2. Reporting frequency: It is possible to agree with the bank on reporting frequencies of IBS. Ten times through working hours? Or one time only, half an hour before the payment cut-off time? In most cases, the bank will charge a fee for every statement it sends, so this should be considered in the design.
3. Delta vs cumulative reporting: As it is possible for the bank to report multiple times a day, it is important to understand how the data is reported. There are two methodologies. In case of delta reporting, only new transactions are reported, relative to the previously distributed IBS. Alternatively, there is cumulative reporting, where all booked items are reported on the statement throughout the day. Delta reporting typically means that the data in your SAP system needs to be appended for every new IBS. Cumulative reporting means that every time you process an IBS in SAP, the data needs to be rebuilt completely.
4. Data integration: The intraday data as provided by the bank needs to be integrated with already existing cash-relevant data to compile a proper reporting view of estimated closing balance for the day. This needs to happen in the cash management module of SAP (FF7* reports). The design of the structure of the cash management report should be carefully aligned with the liquidity structure (i.e. ZBA structure).
5. Prevention of duplications: Integrating the intraday data with existing data should be designed with data duplication in mind. It is paramount that the data on the same cash movement is not counted twice from two sources and data duplication should always be prevented while designing the solution. For example, if we are not careful, a payment flow can be included in the report twice, once from the intraday statement when it is debited and once from the payment in transit GL in the SAP administration. This would result in a skewed estimated closing balance.

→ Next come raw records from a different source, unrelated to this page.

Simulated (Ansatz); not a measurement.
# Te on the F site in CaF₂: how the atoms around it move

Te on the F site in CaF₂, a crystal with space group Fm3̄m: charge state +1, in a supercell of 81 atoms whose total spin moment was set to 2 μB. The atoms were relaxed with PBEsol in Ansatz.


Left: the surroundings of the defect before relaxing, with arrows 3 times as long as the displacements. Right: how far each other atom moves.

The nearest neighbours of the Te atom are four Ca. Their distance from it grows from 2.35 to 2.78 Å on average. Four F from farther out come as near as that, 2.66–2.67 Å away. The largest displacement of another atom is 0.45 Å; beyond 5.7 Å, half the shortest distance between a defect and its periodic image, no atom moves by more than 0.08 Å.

Ultimately, the goal here is to receive and upload intraday bank statements throughout the day and to load cash movement data into your SAP system. This cash-relevant data needs to be made visible through the cash management reports so that the cash manager can better estimate EOD balances and make intelligent decisions related to funding accounts or investing excess funds.

Setting up Intraday Bank Statement reporting in SAP

We will now go into detail on how to setup intraday statement reporting and assume that the basic FI-CO settings for e.g. the company code are already in place. We also assume that the EOD bank statement process has already been implemented. To learn how to set this up, please read this article on virtual accounts.

Cash Management

It is important to understand that intraday statement data is converted into so called ‘Memo Records’ once loaded in SAP. These memo records can be visualized in the cash management reports (FF7AN/FF7BN). We will now explain the necessary settings on the cash management report section to ensure that the intraday data can be made visible in these cash management reports.

Define planning levels

First, we need to define a planning level; a label that is assigned to all cash movements as reported on the intraday statement. The planning level is used to structure the data in the cash management reports.

The level is a two-digit label, freely definable. We set it to C1.

The sign we need to set to blank as cash movements reported on this level can be both positive and negative.

The source will be ‘BNK’. This ensures that this planning level is reported on both ‘cash position’ and ‘liquidity forecast’ in the FF7AN/FF7BN reports.

The descriptions are freely definable. We define it as ‘INTRADAY’.

Define planning types

A planning type is a label under which a ‘memo record’ is stored on the SAP database. A planning type is subsequently linked to a ‘planning level’ to ensure the underlying data can be visualized in the cash management reports.

First, we define the planning type label: we set it identical to the planning level; C1 and link it to planning level C1.

We need to define an archiving category. This defines the data retention period of the memo records. If the period is exceeded and the reorganization program is executed; the memo record data will be cleansed.

The auto-expiry option defines whether the memo record will expire automatically and becomes invisible in the cash management report output. This needs to be enabled. The idea here is that the intraday statement data will be superseded by the EOD statement data once this is loaded after midnight next calendar day. To ensure we do not double count identical cash movements from both sources, the intraday data needs to be expired.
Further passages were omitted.